Comment 2 for bug 1499647

Revision history for this message
Assaf Muller (amuller) wrote : Re: L3 HA: extra L3HARouterAgentPortBinding created for routers

L3HARouterAgentPortBinding is added via a single method: add_ha_port (https://github.com/openstack/neutron/blob/master/neutron/db/l3_hamode_db.py#L312). That method is used in two places, while creating an HA router in _create_ha_interfaces during router creation (https://github.com/openstack/neutron/blob/master/neutron/db/l3_hamode_db.py#L398), and in the L3 agent scheduler, in auto_schedule_router, _schedule_ha_routers_to_additional_agent here https://github.com/openstack/neutron/blob/master/neutron/scheduler/l3_agent_scheduler.py#L150.

The race cannot happen between two create_routers for the same router, and it's not likely it's happening between two auto_schedule_router calls for the same router (That is invoked by sync_routers, which is an RPC method invoked by the L3 agent). So, that leaves a race between create_router and an agent invoking sync_routers on the server.

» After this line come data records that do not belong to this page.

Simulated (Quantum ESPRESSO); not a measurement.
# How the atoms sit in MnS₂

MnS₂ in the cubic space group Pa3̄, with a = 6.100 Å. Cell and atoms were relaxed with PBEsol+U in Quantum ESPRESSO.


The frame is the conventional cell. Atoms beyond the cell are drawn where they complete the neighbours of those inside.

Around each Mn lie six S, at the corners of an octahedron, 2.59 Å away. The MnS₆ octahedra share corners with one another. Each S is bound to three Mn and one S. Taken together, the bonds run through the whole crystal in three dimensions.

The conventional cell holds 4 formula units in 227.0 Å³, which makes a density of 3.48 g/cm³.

Looking at create_router in the HA routers mixin: https://github.com/openstack/neutron/blob/master/neutron/db/l3_hamode_db.py#L378. It's clearly not atomic, at all... I think that after the base DB object is created in line 386, if an RPC call from an agent (Say, it just started/restarted, or an error occurred and it's resyncing), sync_routers will see a router object in the DB and try to bind it to the agent. Basically, I think that an HA router can be bound after the super(L3_HA_NAT_db_mixin, self).create_router(context, router) call in line 378 but before the self._create_ha_interfaces(context, router_db, ha_network) call in line 398. I verified this by putting a break point right after the super create_router call, restarting a L3 agent, and hitting continue in pdb. After that when trying to list the router bindings for that router I got the trace described in the bug report.

Ann, Eugene - Thoughts on how to solve this issue? One way is modify the patch proposed (Keeping the new unique constraint), but in _create_ha_port_binding catching the unique constraint violation and returning the binding instead of raising an exception (i.e. changing _create_ha_port_binding to _create_or_get_ha_port_binding).